As a parent, you have probably often heard the phrase "pick your battles carefully." Of course, this means that some battles should be fought, and some should be left alone. In other words, the really important matters need to be addressed (e.g., drug use), whereas some smaller issues can simply be ignored (e.g., sibling rivalry). However, there is one crucial component to "picking battles carefully," and that is prioritizing.

While it is important to pick your battles carefully, it's even more important to pick them one at a time. Too often, parents attempt to address multiple behavioral issues at once. For example:

Your teenage son comes home and tells you that he has been suspended from school for two days because he cussed-out his teacher (problem #1). So you wisely state that he will be "grounded" for those two days as well. Upon hearing this, your son becomes belligerent and calls you a "bitch" (problem #2). Your reaction to that is to add another consequence, specifically no television or computer privileges for these two days. This angers your son even more, so he stomps-off to his bedroom and slams his bedroom door so hard that the clock hanging on the wall crashes to the floor and breaks (problem #3). The next day, you discover that your son left the house while you were at work when he was supposed to be grounded (problem #4). So, when you get home, you tell him that he is now grounded for the rest of the week. He gets even angrier… and on it goes!

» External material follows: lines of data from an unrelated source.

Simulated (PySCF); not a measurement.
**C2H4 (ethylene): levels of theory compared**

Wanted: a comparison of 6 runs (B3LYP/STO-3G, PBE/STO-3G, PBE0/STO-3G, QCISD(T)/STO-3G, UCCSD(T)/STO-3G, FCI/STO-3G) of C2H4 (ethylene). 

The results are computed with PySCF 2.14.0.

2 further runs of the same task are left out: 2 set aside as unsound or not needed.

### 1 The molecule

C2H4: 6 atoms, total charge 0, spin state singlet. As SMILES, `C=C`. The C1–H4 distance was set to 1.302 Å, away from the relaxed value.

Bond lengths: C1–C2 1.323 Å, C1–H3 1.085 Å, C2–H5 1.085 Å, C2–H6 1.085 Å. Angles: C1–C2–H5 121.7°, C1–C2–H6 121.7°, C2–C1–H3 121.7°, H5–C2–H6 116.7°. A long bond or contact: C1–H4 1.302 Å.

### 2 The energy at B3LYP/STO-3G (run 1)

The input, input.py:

So, in this scenario, the first problem (a two-day suspension from school) resulted in four additional problems. Now let's replay this scenario and employ the "prioritizing principle":

Your son tells you that he has been suspended from school for two days. Since you don't want him to be running all over town during that time, you state that he will be grounded during the suspension. This angers him and he calls you a bad name. Being aware of the prioritizing principle, you calmly state, "Using that language is not acceptable. I understand that you're upset about being suspended and grounded for two days, but you surely don't expect a two-day vacation with a free pass to do whatever you want. I could ground you for a week - since you called me a name like that - but I'm willing to overlook it for now since we have this other issue to deal with."

In this way, the problems are less likely to pile-up. Now, here are the exact steps involved in the "prioritizing principle":

Let's assume that your teenage daughter has five behavioral issues that you want to address:
  1. spending too much time texting her girlfriends instead of doing homework,
  2. not cleaning her room,
  3. chronically coming home about 30 minutes after curfew,
  4. dating a much older boy that you do not approve of,
  5. and constantly arguing with you about why she should be able to get her lip pierced.

Rather than fighting all these battles at once, you are going to pick the most urgent issue, and then break that issue down into even smaller sub-steps.

So, step one is to identify the current “most problematic” issue. The big question to ask yourself in order to identify this issue is, "Of the five problems I am currently having with my daughter, which one puts her safety at risk the most?" Some parents might say that curfew violation is a big safety issue. Others might believe that dating an older boy who may not be a good influence is the larger issue. But the point here is this: of the two top issues to address, your job is to only address one! So, let's say that you view curfew violation and dating an older boy as equally problematic. In keeping with the prioritizing principle, you choose to deal with the dating issue.

In step two, you have an agenda: to get your daughter to stop seeing her boyfriend. But you're going to break this down into small, manageable sub-steps. For example:
  • Sub-step one might be to have a heart-to-heart talk with your daughter regarding your concerns about her older boyfriend. After you've spoken, you allow your daughter to speak her mind. Then let it rest. Don't fall into an argument. Both of you have said your piece – that's enough for now.
  • Sub-step two might be to make contact with the parents of your daughter's boyfriend. Get to know them. See what they're like.
  • Sub-step three might be to invite this boyfriend over to the house so you can get to know him.
  • Sub-step four could include your evaluation of the boyfriend and his parents (now that you have met them) to see if this boy is, indeed, a bad influence. If not, you might consider allowing your daughter to see him – but only on certain occasions, in certain places, and at certain times. If the boyfriend or his parents do seem to be a poor influence, then you can create another sub-step. Perhaps this new sub-step would include a new house rule (e.g., "No boyfriends 18 years of age or older") and a consequence for violating the rule (e.g., "If you choose to see this young man, you also choose the consequence, which is grounding with no privileges – the duration yet to be determined").

So in the example above, you picked just ONE battle, but you also picked just ONE intervention at a time while dealing with it.

In summary, take time to understand the complexities of adolescence. This will help you empathize with your teenager when parent-child conflict arises. Remember that constant changes, pressure to conform, worries about the future, and personal insecurities produce an enormous amount of anxiety. The teenage years are some of the most trying years to manage, and the battles at home are usually a direct reflection of your teenager's emotional state. Thus, don’t forget to use the prioritizing principle when attempting to resolve behavioral issues. Prioritize the issues that are the most important to address. Both mother and father should discuss which issues are non-negotiable, then communicate these expectations to their teenager. Keep in mind that these issues will differ for every family. Although teenagers will still push the boundaries, pre-emptive communication and use of the prioritizing principle will help defuse battles more quickly – and will also keep problems from piling up.